Weak Lensing Peaks Absence

Weak gravitational lensing convergence maps, constructed from the shapes of background galaxies, show peaks — local maxima in the projected mass distribution — corresponding to galaxy clusters and groups along the line of sight. The number counts of these convergence peaks as a function of signal-to-noise threshold are sensitive to the abundance of massive structures and therefore to the combination σ₈(Ω_m/0.3)^0.5 known as S₈. Several weak lensing surveys, including KiDS and HSC, find that the observed peak counts are lower than predicted from Planck CMB-calibrated ΛCDM models across a range of thresholds, with the deficit being most significant at high signal-to-noise (corresponding to the most massive structures). This absence of high-amplitude convergence peaks is consistent with the broader S₈ tension but provides an independent and complementary measurement of the structure growth amplitude that does not rely on two-point statistics.

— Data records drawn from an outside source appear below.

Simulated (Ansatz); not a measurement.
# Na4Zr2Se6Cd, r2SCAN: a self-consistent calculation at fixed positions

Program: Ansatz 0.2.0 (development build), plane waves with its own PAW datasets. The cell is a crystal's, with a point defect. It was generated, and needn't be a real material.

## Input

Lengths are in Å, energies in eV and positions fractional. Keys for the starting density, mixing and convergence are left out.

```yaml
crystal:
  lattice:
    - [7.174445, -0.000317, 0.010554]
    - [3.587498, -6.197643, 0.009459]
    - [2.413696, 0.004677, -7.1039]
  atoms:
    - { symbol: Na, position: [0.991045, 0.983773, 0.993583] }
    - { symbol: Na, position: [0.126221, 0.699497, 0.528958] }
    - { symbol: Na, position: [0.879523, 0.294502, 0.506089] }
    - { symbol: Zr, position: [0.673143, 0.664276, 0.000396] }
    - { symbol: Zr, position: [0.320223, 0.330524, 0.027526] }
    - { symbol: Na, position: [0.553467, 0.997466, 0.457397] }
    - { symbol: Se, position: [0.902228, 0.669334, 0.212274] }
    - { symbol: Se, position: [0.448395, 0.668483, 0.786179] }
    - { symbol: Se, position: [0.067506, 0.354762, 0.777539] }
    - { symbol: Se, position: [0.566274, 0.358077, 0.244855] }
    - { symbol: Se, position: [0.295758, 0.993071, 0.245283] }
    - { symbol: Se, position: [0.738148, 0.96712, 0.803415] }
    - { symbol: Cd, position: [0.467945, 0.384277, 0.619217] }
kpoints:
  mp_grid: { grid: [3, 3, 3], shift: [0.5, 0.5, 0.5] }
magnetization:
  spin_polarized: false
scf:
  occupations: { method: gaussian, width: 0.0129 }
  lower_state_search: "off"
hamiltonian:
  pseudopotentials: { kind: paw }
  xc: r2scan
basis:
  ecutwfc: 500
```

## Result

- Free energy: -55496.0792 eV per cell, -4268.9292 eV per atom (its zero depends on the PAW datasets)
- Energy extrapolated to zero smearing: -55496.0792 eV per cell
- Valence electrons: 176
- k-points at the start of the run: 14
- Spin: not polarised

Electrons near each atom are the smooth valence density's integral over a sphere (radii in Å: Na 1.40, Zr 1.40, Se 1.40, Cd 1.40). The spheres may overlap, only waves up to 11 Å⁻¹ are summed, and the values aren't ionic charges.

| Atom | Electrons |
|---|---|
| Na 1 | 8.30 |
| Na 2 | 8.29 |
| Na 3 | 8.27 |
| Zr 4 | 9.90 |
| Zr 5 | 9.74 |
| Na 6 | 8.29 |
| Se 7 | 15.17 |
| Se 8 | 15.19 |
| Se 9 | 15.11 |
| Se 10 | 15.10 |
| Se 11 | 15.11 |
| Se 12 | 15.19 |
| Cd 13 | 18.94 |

Successive Collision Theory explains the deficit of high-amplitude weak lensing convergence peaks through the locally suppressed structure growth caused by the enhanced Λ_eff within the KBC supervoid. In SCT, the effective expansion rate in the local universe is elevated above the globally averaged value from the CMB, and this enhanced expansion rate partially counteracts gravitational infall on all scales within the void. The growth of matter perturbations is suppressed by the enhanced Λ_eff in the same way that a cosmological constant suppresses growth — by providing an additional repulsive contribution to the Friedmann equation that reduces the growth factor f = d ln δ/d ln a. The highest-amplitude convergence peaks, corresponding to the most massive clusters, are most sensitive to this growth suppression because their abundance is exponentially sensitive to the matter power spectrum amplitude. The SCT prediction is therefore a deficit in massive cluster counts — and hence convergence peak counts — that is largest at the highest signal-to-noise thresholds, consistent with observations.

The gravitational superposition mechanism introduces a competing effect that partially compensates the growth suppression at intermediate scales: it adds effective gravitational influence that boosts the convergence at the positions of existing clusters while not creating new clusters. The net effect on peak counts is a reduction in the number of peaks above the highest thresholds (where new cluster formation is suppressed) combined with a slight broadening of the convergence distribution around existing clusters (where superposition adds to the lensing signal). This produces a specific shape change in the peak count function — a deficit at high S/N with a slight excess at intermediate S/N — that is a unique SCT prediction distinguishable from a simple uniform rescaling of σ₈ or from a warm dark matter free-streaming suppression that affects small-scale power uniformly.